Idaho Legislature on the brink of wrapping up its work for the year

Yahoo04-04-2025
The Idaho State Capitol building in Boise on Jan. 23, 2024. (Otto Kitsinger for Idaho Capital Sun)
After 88 days in session, the Idaho Legislature moved closer to finishing its business for the year Thursday at the Idaho State Capitol in Boise.
On Thursday night, the Idaho House of Representatives adjourned until 10 a.m. Friday, while the Idaho Senate adjourned until 9:30 a.m. Friday.
Legislators hoped to wrap up all of their work Thursday. But just before 7 p.m., Senate Majority Leader Lori Den Hartog, R-Meridian, said the Senate was short on staff and the paperwork and procedural work necessary to wrap up would have taxed the staff and kept everyone at the Statehouse way too late.
Moments later, House Majority Leader Jason Monks, R-Meridian, said the House hopes to finish its work Friday, but House members may need to work into the afternoon.
'Hopefully we'll be able to finish it all up tomorrow,' Monks said Thursday night.
To move closer to adjournment, legislators passed many of the unresolved agency budgets over the course of about 12 hours Thursday.
The Idaho Senate kicked off the action Thursday morning by unanimously passing a key fiscal year 2026 natural resources maintenance of operations budget that the Senate had retained on its calendar for a month without taking action.
The natural resources budget, House Bill 248, was the last of 10 maintenance of operations budgets that needed to pass both chambers of the Idaho Legislature. The Idaho House of Representatives had already passed the natural resources budget back on Feb. 20.
By Thursday afternoon, the House picked up the budget-passing baton, passing key budgets for the Idaho Transportation Department, the Idaho Office of Energy and Mineral Resources and Idaho State Liquor Division — all three of which had previously failed.
Thursday's action by the Idaho Senate and Idaho House to pass many of the final budgets built upon the momentum JFAC generated a day earlier by rewriting the final failed budget enhancements and sending those rewritten budgets on to the Idaho House and Idaho Senate.
During a break in the action Thursday, Rep. Wendy Horman, R-Idaho Falls, provided a summary of the fiscal year 2026 budget. Horman said the full budget represents a 6.7% increase over the current budget, with 5% of the increase accounted for in the maintenance of operations budgets.

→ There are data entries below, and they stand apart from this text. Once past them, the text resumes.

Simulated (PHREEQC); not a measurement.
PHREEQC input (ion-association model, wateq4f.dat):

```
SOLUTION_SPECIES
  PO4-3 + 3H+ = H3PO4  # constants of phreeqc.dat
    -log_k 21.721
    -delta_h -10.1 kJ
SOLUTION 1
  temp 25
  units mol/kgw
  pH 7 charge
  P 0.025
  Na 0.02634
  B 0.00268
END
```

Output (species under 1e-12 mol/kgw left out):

Horman said legislators are leaving a $400 million ending balance, in case of an economic downturn.
'We have work that we can all be proud of, because we have been able to fund essential governance services while returning as much money to the taxpayer as possible in setting a balanced budget,' Horman said.
Thursday was the 88th day of the 2025 legislative session, which gaveled in back on Jan. 6.
There is no requirement to adjourn legislative sessions by any certain date.
Most legislative sessions run for about 80 to 90 days.